Plaintiff brings claims against Defendant for bad faith, negligence, breach of contract, and violation of Washington's Consumer Protection Act. (See Dkt. No. 1-2 at 4-7.) One of Plaintiff's claims in her complaint is that Defendant refused to relocate Plaintiff, even though she had ALE coverage under her policy. (Id. at 4.)

Defendant claims that it learned during discovery that Plaintiff seeks additional ALE. (Dkt. No. 13 at 4.) Plaintiff responded to discovery regarding her claims by asserting that she was entitled to additional ALE beyond that awarded in the appraisal. (Id.) Specifically, Plaintiff claims the following:

Additional Living Expenses: For the time period from the fire to the date of the appraisal award, May 21, 2017 - January 25, 2018 (249 days), and for the nine month time period from the appraisal award until Plaintiff[] moved back into [her] home (prior to the completion of construction), less the three month period included in the appraisal award (net six month period post appraisal award). Damages
calculated based on the appraisal award of $285/day are $122,265.
(Id.) Plaintiff does not purport to have spent $122,265 on ALE. (Dkt. No. 14-2 at 6.) Defendant moves for summary judgment on the issue of ALE. (See Dkt. No. 13.)

II. DISCUSSION

A. Summary Judgment Legal Standard

A court must grant summary judgment "if the movant shows that there is no genuine dispute as to any material fact and the movant is entitled to judgment as a matter of law." Fed. R. Civ. P. 56(a). A dispute of fact is genuine if there is sufficient evidence for a reasonable jury to find for the nonmoving party. Anderson v. Liberty Lobby, Inc., 477 U.S. 242, 248 (1986). A dispute of fact is material if the fact "might affect the outcome of the suit under the governing law." Id. At the summary judgment stage, evidence must be viewed in the light most favorable to the nonmoving party, and all justifiable inferences are to be drawn in the nonmovant's favor. Id. at 255.

B. Appraisal Award

Generally, under Washington law, an appraisal award is conclusive as to the amount of loss. See Lloyd v. Allstate Ins. Co., 275 P.3d 323, 328 (Wash. Ct. App. 2012); Bainter v. United Pac. Ins. Co., 748 P.2d 260, 262 (Wash. Ct. App. 1988). A party may only challenge an appraisal award on "allegations of bias, prejudice, or lack of disinterestedness on the part of either an appraiser or the umpire." Bainter, 748 P.2d at 262.

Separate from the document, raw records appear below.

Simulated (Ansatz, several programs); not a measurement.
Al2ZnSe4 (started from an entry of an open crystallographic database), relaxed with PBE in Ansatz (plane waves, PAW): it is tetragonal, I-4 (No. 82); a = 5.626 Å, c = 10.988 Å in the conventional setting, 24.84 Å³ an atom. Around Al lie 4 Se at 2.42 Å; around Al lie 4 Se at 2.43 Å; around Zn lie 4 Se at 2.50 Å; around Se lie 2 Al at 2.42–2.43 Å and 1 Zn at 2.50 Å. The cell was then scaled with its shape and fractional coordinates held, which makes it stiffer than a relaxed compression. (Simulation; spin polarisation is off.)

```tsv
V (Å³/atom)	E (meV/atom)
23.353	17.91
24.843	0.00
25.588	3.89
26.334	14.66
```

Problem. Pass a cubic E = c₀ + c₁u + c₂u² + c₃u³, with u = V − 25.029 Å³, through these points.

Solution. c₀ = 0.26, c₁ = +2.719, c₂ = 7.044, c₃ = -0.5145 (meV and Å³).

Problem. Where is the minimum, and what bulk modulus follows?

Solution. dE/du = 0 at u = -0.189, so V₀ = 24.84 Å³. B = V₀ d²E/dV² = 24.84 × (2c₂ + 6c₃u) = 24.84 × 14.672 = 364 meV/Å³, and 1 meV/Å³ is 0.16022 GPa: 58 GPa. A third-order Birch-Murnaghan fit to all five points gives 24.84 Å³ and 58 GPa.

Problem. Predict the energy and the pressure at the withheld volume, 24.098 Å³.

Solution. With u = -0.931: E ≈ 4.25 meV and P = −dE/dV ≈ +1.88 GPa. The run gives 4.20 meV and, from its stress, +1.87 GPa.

Defendant argues that summary judgment should be granted as to Plaintiff's claimed ALE because the appraisal award conclusively determined all ALE. (See Dkt. No. 13.) However, Plaintiff argues that the appraisal award is only for a three-month period, and that she is owed more ALE for a period of time that the appraisal award did not evaluate or cover. (See Dkt. Nos. 13 at 4, 16 at 11-21.) Plaintiff and Defendant disagreed as to the amount of damage to Plaintiff's home caused by the fire, and because of this disagreement and the resulting construction delay, Plaintiff spent over 249 days in her damaged home before construction began. (See Dkt. Nos. 13 at 2-4, 16 at 5-11.) Because of the disagreement, the parties asked appraisers to evaluate the "[s]cope and cost of fire damages resulting from [the] kitchen fire." (See Dkt. No. 17-6.) When the appraisers submitted their appraisal, the award "included a [f]air market rental val[u]e for the residence for a 3-month [period of restoration] . . . ." (Dkt. No. 17-7 at 3.) Up until construction began, over 249 days after the fire, no "period of restoration" had begun. Therefore, a genuine dispute exists as to whether the ALE in the appraisal award includes the time period before construction began. And under the plain language of the ALE provision, Plaintiff appears to be entitled to more ALE.

After construction began, Plaintiff contends that she remained in her house because she believed that she would not be reimbursed for relocation expenses. (See Dkt. No. 16.) She only moved out of her home when Verity & Light told her it would not start roof construction until she left. (Dkt. No. 14-2 at 5.) The roof construction began almost six months after construction began. (Id.) Plaintiff stayed in alternative housing for about three months, and then returned to her home. (Id. at 6.) Because Defendant asserts that the ALE included in the appraisal award is specifically for a three-month period (see Dkt. Nos. 13 at 3-4, 14-3 at 6), and because the construction time actually took at least nine months, a genuine dispute exists as to whether the appraisal award is meant to cover the additional six months of construction. A reasonable trier of fact could find, for example, that the appraisers were demonstrating to the parties how to calculate ALE for the actual period of restoration, should it exceed the three-month period. This is especially true considering the appraisers were only asked to determine the "[s]cope and cost of fire damages resulting from [the] kitchen fire." (See Dkt. No. 17-6.)

Therefore, a genuine dispute exists as to whether the appraisal award is conclusive as to Plaintiff's total ALE damages.

However, a genuine dispute does not exist as to whether the appraisal award is conclusive as to ALE damages for a three-month period of construction. --------

III. CONCLUSION

For the foregoing reasons, Defendant's motion for summary judgment (Dkt. No. 13) is DENIED.

DATED this 19th day of August 2019.

/s/_________

John C. Coughenour

UNITED STATES DISTRICT JUDGE


Summaries of

Hagi-Mayow v. State Farm Fire & Cas. Co.

UNITED STATES DISTRICT COURT WESTERN DISTRICT OF WASHINGTON AT SEATTLE
Aug 19, 2019
CASE NO. C18-0986-JCC (W.D. Wash. Aug. 19, 2019)
Case details for

Hagi-Mayow v. State Farm Fire & Cas. Co.

Case Details

Full title:MARIAN HAGI-MAYOW, Plaintiff, v. STATE FARM FIRE AND CASUALTY COMPANY…

Court:UNITED STATES DISTRICT COURT WESTERN DISTRICT OF WASHINGTON AT SEATTLE

Date published: Aug 19, 2019

Citations

CASE NO. C18-0986-JCC (W.D. Wash. Aug. 19, 2019)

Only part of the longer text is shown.